\documentclass{article}
\pagestyle{myheadings}
\markright{Computing Science: Speaking of Mathematics}
\frenchspacing
\hyphenation{Legendre}
\newcommand{\AsTeR}{A\kern -.1667em\lower .5ex\hbox {S}%
\kern -.175em{T}\kern -.1667em\lower .5ex\hbox {E}\kern -.175em R}
\newcommand{\dx}{\,dx}
\newcommand{\dy}{\,dy}
\newcommand{\url}[1]{$<$#1$>$}
\begin{document}
\title{Computing Science\\Speaking of Mathematics
\thanks{Reprinted from \emph{American Scientist} Volume 84, Number 2,
March--April, 1996, pages 110--113. This reprint is provided
for personal and noncommercial use. For any other use, please
send a request to Permissions, \emph{American Scientist}, P.O.
Box 13975, Research Triangle Park, NC, 27709, U.S.A., or by
electronic mail to perms@amsci.org. Author's address: 211
Dacian Avenue, Durham, NC, 27701, U.S.A., bhayes@amsci.org.
Entire contents \copyright 1996 Brian Hayes.}}
\author{Brian Hayes}
\date{}
\maketitle
Computers, and networks of computers, have opened up a new channel
of communication for people who are blind or visually impaired.
Much information stored and transmitted in electronic form---%
including vast streams of text that flow over the Internet---can
be made accessible to the visually impaired reader through a
computer equipped with a nonvisual output device. This device
commonly takes the form of a text-to-speech transducer that reads
aloud the content of a display screen. Compared with other media
such as tape-recorded books and Braille publications, computerized
sources of information offer the important advantages of immediacy
and independence: Visually disabled readers get the information as
soon as anyone else does, and they can get at it without
assistance.
Text-to-speech systems work reasonably well with plain, linear
prose, like that found in most newspaper articles and electronic-mail
messages. But what about the visually impaired student of
mathematics or computer science or engineering, whose reading
matter may well include more-challenging constructs? Take a look
at this equation: $$\lim_{x \to \infty}\int_0^x e^{-y^2} \dy =
\frac{\sqrt{\pi}}{2}$$ Now try to visualize it without seeing it.
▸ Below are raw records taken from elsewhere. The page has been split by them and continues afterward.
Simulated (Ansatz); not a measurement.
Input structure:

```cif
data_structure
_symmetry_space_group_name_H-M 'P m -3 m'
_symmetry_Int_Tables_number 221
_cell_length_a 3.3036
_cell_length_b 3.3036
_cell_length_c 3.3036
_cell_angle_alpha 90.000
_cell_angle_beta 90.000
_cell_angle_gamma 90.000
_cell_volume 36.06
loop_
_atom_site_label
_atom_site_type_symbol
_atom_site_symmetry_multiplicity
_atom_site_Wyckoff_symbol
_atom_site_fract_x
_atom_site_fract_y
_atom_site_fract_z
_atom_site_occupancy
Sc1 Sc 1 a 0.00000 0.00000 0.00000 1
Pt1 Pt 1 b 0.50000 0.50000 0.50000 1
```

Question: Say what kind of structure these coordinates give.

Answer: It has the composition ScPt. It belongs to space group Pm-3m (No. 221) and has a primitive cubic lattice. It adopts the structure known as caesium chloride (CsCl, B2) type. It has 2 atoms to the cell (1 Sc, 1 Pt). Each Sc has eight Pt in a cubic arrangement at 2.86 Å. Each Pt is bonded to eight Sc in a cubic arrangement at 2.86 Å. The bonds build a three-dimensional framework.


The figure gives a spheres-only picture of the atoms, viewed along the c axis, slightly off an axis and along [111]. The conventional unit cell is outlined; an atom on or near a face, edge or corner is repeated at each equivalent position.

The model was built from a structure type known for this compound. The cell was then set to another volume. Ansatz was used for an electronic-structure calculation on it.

A text-to-speech system is likely to stumble badly when trying to
read such an expression. For one thing, the usual left-to-right
convention of English fails here; in some places within the
equation the natural sequence is from top to bottom, and elsewhere
from bottom to top. Furthermore, reading the symbols in \emph{any}
fixed sequence yields a phonetic string so long that you've
forgotten the beginning by the time you reach the end.
The challenges of teaching a computer to read mathematics aloud
are taken up in a thoughtful series of papers by T. V. Raman, and
in a software system called \AsTeR{}, which Raman developed while
he was a doctoral candidate at Cornell University. \AsTeR{}
performs audio formatting and rendering of mathematical notation,
and it allows the listener to browse actively through complex
mathematical expressions and other forms of structured text.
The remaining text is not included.